An exponential Lévy process is typically modelled via $$ S_t = S_0\exp\left(\left(r-q+\omega\right)t+X_t\right),$$ where $X_t$ is a Lévy process with $X_0=0$. A Lévy process includes three model features: a linear drift, diffusive shocks and jumps (which may be large and rare or small and frequent). The number $\omega$ is called martingale correction or Jensen's correction and ensures the martingale property.

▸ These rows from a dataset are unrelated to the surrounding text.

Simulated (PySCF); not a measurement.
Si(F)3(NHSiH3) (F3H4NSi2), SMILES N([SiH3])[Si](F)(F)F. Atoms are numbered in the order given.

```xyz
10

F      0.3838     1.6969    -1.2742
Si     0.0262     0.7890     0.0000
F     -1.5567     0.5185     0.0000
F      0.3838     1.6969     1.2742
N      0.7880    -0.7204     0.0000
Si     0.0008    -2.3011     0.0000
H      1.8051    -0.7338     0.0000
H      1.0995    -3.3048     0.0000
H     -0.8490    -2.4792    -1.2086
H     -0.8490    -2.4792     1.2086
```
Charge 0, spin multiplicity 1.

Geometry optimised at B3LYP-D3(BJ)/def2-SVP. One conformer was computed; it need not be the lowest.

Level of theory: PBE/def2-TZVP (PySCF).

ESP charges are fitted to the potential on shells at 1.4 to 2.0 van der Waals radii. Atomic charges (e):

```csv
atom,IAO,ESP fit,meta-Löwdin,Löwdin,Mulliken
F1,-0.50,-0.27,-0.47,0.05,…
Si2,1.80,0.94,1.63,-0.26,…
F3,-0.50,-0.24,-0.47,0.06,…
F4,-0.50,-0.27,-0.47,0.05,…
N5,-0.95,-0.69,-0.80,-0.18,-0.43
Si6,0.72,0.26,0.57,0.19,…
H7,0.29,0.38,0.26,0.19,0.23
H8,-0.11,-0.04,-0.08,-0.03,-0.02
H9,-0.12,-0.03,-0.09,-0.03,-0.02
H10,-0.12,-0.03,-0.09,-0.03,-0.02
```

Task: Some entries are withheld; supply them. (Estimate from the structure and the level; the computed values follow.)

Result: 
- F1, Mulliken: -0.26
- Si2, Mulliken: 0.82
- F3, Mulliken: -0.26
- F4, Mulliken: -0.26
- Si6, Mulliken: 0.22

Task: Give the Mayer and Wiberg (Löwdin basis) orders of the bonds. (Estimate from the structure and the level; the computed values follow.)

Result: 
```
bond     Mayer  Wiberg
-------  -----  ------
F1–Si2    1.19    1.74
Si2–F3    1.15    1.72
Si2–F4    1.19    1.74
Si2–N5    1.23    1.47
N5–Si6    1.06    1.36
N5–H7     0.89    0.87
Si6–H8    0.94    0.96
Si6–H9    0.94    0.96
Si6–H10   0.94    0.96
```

For our standard finance theory to work, the reinvested and discounted stock price, $S_te^{-(r-q)t}$, needs to be a martingale under $\mathbb{Q}$ (assuming constant interest rates and dividend yields). Let $(\mathcal{F}_t)$ denote the natural filtration of $X_t$. Then, for any $s\leq t$,
\begin{align*}
\mathbb{E}^\mathbb{Q}[S_t|\mathcal{F}_s] &= \mathbb{E}^\mathbb{Q}[S_0e^{(r-q+\omega)t+X_s+(X_t-X_s)}|\mathcal{F}_s] \\
&= S_0e^{(r-q+\omega)t} e^{X_s} \mathbb{E}^\mathbb{Q}[e^{X_t-X_s}] \\
&= S_s e^{(r-q+\omega)(t-s)} \mathbb{E}^\mathbb{Q}[e^{X_{t-s}}],
\end{align*}
where we used that $X_s$ is $\mathcal{F}_s$-measurable, and $X_t-X_s\overset{d}{=} X_{t-s}$ is independent of $\mathcal{F}_s$, see here.
Let $\varphi_{X_t}(u)=\mathbb{E}[e^{iuX_t}]$ be the characteristic function of the Lévy process $X_t$. The Lévy-Khintchine formula states that $\varphi_{X_t}(u)=e^{t\Psi(u)}$ which follows from the infinite divisibility of a Lévy process. The function $\Psi$ is called the characteristic exponent and captures the drift, diffusion and jump components of $X_t$.
Then,
\begin{align*}
\mathbb{E}^\mathbb{Q}[S_t|\mathcal{F}_s] &= S_s e^{(r-q+\omega)(t-s)} \varphi_{X_{t-s}}(-i) \\
&= S_s e^{(r-q+\omega)(t-s)} e^{(t-s)\Psi(-i)}.
\end{align*}
Hence, setting $\omega=-\Psi(-i)$ yields
\begin{align*}
\mathbb{E}^\mathbb{Q}[S_t|\mathcal{F}_s] &= S_s e^{(r-q)(t-s)},
\end{align*}
which in turn implies that the discounted reinvested stock price is indeed a $\mathbb{Q}$-martingale.
Note that $$\omega=-\Psi(-i)=-\frac{1}{t}\ln\left(\varphi_{X_t}(-i)\right)$$ is independent of time. Thus, for an exponential Lévy process, the martingale property is ensured to hold if you verify that $\mathbb{E}^\mathbb{Q}[S_t]=S_0e^{(r-q)t}$.